Late spending, exacerbated by a mid-battle candidate switch, and lack of attention to voters’ top concerns are among the reasons Democrats’ lost the White House last year, the Democratic National Committee says in its assessment of the defeat.

The DNC started briefing top Democrats this week on parts of its post-election review, a highly anticipated post-mortem for a party still divided over what led to President Donald Trump’s second victory and how to forge a path back to electoral power.

DNC officials argued Democrats didn’t spend early or consistently enough to engage and persuade voters, one of several problems the party faced in 2024, the committee said. Swapping Joe Biden with Kamala Harris atop the ticket intensified those systemic, long-term problems for the party, the officials said, according to two people briefed by the DNC this week and granted anonymity to discuss those conversations. So far, Biden's age has not come up, they said.
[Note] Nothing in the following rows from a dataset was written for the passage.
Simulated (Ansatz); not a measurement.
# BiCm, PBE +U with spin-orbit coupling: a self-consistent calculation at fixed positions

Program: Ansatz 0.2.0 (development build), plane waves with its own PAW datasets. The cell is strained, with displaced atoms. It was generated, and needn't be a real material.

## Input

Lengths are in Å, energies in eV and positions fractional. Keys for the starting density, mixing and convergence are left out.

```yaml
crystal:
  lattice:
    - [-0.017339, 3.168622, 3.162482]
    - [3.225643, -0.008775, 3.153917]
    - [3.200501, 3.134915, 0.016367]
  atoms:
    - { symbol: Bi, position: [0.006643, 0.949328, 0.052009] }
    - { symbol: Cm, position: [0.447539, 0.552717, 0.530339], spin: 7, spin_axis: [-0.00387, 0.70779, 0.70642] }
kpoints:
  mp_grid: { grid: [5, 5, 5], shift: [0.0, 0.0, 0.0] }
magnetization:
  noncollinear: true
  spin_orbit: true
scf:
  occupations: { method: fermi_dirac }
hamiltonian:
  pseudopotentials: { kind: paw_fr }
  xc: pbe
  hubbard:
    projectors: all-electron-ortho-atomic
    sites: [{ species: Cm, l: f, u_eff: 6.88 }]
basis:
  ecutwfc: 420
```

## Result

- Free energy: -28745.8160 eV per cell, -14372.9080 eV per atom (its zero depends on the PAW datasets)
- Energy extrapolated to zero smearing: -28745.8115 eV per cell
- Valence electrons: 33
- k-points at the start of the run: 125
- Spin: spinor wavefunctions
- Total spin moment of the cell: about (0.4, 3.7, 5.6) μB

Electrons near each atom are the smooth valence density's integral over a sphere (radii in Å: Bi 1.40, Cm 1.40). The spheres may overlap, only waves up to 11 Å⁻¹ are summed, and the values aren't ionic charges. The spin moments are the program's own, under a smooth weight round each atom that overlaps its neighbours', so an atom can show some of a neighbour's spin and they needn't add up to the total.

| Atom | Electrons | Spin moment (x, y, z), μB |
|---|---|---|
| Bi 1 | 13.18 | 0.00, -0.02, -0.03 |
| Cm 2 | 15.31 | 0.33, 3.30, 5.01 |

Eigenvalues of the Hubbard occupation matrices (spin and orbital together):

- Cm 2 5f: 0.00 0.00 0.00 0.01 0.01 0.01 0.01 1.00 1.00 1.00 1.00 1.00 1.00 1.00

The DNC officials said the party’s failure to respond to voters’ top issues led to losses across once-core constituencies, including working class voters. One of the people briefed said they understood that assessment to mean Democrats “didn’t talk enough about bread-and-butter issues, and instead, we talked about social issues, social anxieties.” That could portend a DNC critique of the Harris campaign, which some Democrats said emphasized abortion and democracy over the economy and immigration.

The DNC is not expected to release its post-election report until after the New Jersey and Virginia elections in November, arguing privately they must focus on the off-year races in which Democrats appear poised to win the blue states.

The third person briefed on the report said it will examine Democrats’ role in the media ecosystem, advocacy, organizing and technology, and make recommendations for how the party can improve. It will also analyze paid content, messaging, candidate travel and spending decisions from last year.

One of the people described the takeaways as “one, we can’t invest late in building out infrastructure in the states, and two, long-term investment is more important than late investment.”

“The problem with our side — we saw it in 2016, 2020 and 2024 — the money comes late and we need the money to come earlier. The issue for our side is not the lack of money, it’s how late it comes,” the person added.

Even so, it’s not clear how some of these conclusions square with reality.

The Biden campaign did only maintain a skeletal on-the-ground staff in some battleground states, worrying in-state Democrats, as POLITICO reported in December 2023. But Biden’s campaign also started communicating with voters earlier than any other modern presidential reelection campaign.

Biden’s campaign dropped $25 million on ads in September 2023, earlier than both Barack Obama and Donald Trump’s reelection timelines. It spent another $30 million in March 2024 on ads. At the time, Biden’s team argued this early investment would activate key voters.

What questions the DNC tackles in its post-mortem, what conclusions it draws, and who it blames, if anyone, will inevitably inflame Democrats, reopening wounds over an election in which the party lost ground with voters across every demographic and ceded every swing state.

DNC Chair Ken Martin pledged to publicly release the results after he was elected in February, turning what would end up in the post-election review into a parlor game for frustrated Democrats. Some hope the party will take aim at the consultant class, a position Martin ran on during his in-house race. Some Democrats want the leadership of Harris’ campaign to receive more direct blame, while others point fingers at Future Forward, the flagship super PAC that backed her bid. And others believe the DNC needs to more aggressively reevaluate its own role in the defeat.

It’s also not clear if the report will tackle Biden’s advanced age — a top attack line from the GOP that his team downplayed, but one that was put on national display during his disastrous debate performance — and well as his decision to not exit the race until three months before the election.

So far, in these sessions, the DNC did not call out any person or entity by name, these two people said, but one acknowledged, “I don’t know what’s in the full document.”

When asked about the briefings, a DNC aide said the committee was in regular contact with Democrats to share early insights of its analysis, but added the report was not complete and interviews are still ongoing. The aide warned that topics not covered in the briefings may be addressed in the final assessment.

Two of those briefed said the DNC is also using the sessions to prepare for the New Jersey and Virginia elections, where it’s piloting new voter contact projects.

“The DNC has this core role as an infrastructure hub, and they’re looking critically at where that wasn’t strong enough and early enough,” the second person continued. “There were a lot of conversations about what kind of quality persuasion tactics should be deployed, how long that stuff takes, the perpetual problem of talking to voters at the very end of the cycle.”

They also said the DNC shared an analysis of the Republican ecosystem, particularly focused on their online communications, where Democrats “tend to go dark in the off-years in a way [Republicans] don’t do,” the person added.